Tag Archives: Gini coefficients

darn you, Oprah.

So many of the South Africans I’ve spoken to have voiced some curiosity regarding the perception others have of South Africa. Now, I won’t pretend that I have the authority to speak on behalf of the rest of America, but I can speak from my own experience.

All too often, when I shared my imminent travel plans with others, the typical reaction was, “Oh, South Africa? Where in South Africa? Johannesburg?! Be careful, it’s dangerous.” This was accompanied by a grimace and furrowed eyebrows, a look that betrayed their concern for my future well-being. The warning was then followed by some suggestion about what I should do to ensure my safety during my daring visit. According to my skeptical listeners, I should carry mace, and maybe even a gun, one suggested (and unfortunately I’m not sure if he was joking). Ironically, my self-appointed advisers had never traveled to the country, and few had even ventured to Africa. What they knew about South Africa came from Oprah show episodes (focusing on the ills within South African society) and the occasional PBS special, which they only half-listened to while they multi-tasked.

I wrote off their concern as a bunch of hokum. And after having spent about a month in the country, here’s my great epiphany: South Africa really is not all that different (profound, no?). Yes, there’s poverty—stark poverty. Yes, this country has one of the highest Gini coefficients in the world, making it one of the most unequal societies in the world. And yes, this phenomenon, where wealth is directly juxtaposed with poverty, breeds crime and violence. I don’t mean to discount any of this. But if we took a closer look at our own society, in America, how difficult would it be to find people living in similar states of poverty, or pockets within cities where crime rates are equally high?

Many South Africans refute the perception of South Africa that’s portrayed around the world. Yes, there are differences between the U.S. and South Africa: Most South Africans proficiently speak an average of five different languages. Jazz and blues are to South Africa what pop music is to the U.S. And people, on the whole, are much better dancers. HIV/AIDS and race are real issues that continue to plague the country, but doesn’t the U.S. have its own set of issues to contend with (i.e. Sarah Palin) (kidding)?

The aforementioned race issue, stated simplistically, is complex.  There is a dichotomy in regards to race in the country, and it largely depends on where you are. In cosmopolitan Johannesburg, I’ve seen whites, blacks and coloureds intermingling at restaurants, in coffee shops—perhaps to a greater extent than I’ve seen in the U.S. (although this may be just because I’m more conscious of it).  However, on Day Two of my internship at City Press I accompanied fellow reporters to Ventersdorp, the scene of Eugene Terre’blanche’s death. The white supremacist was allegedly murdered by two of his black farm workers, and we joined the battalion of reporters who flocked to the scene of the crime in the days after his death.

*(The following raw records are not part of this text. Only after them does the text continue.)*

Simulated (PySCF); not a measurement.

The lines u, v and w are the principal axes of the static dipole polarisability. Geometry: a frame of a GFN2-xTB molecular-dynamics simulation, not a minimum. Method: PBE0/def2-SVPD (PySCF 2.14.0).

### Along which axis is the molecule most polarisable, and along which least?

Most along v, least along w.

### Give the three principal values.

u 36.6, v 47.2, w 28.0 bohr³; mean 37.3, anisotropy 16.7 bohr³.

In Ventersdorp, men loitered on street corners, with nowhere to go, no job to report to due to soaring unemployment rates. Cars slowly paced up and down sandy roads. I sat inside the local Wimpy, where blacks and whites sat at adjacent tables. But never once did I witness any interaction between them—in the restaurant, at the petrol station or on the streets. This was entirely contradictory to what I’d seen in Joburg, but some say this is characteristic of many small towns in South Africa. And as I reflect on the trip to Ventersdorp, I most readily recall the silence, the lack of the cacophonous sounds that bring a town to life. The racial tensions were palpable, in a way I’d never experienced before.

Still, there’s a side of South Africa that doesn’t make headlines. It hasn’t been exoticized or glamourized, essentially because there’s virtually nothing different about it. By no means do I intend to discount the importance of the issues that do make headlines: corruption within government, shady officials, the rates of HIV/AIDS and tuberculosis. But there’s the side of South Africa that doesn’t make headlines in the U.S., simply because there’s nothing utterly unfamiliar about it.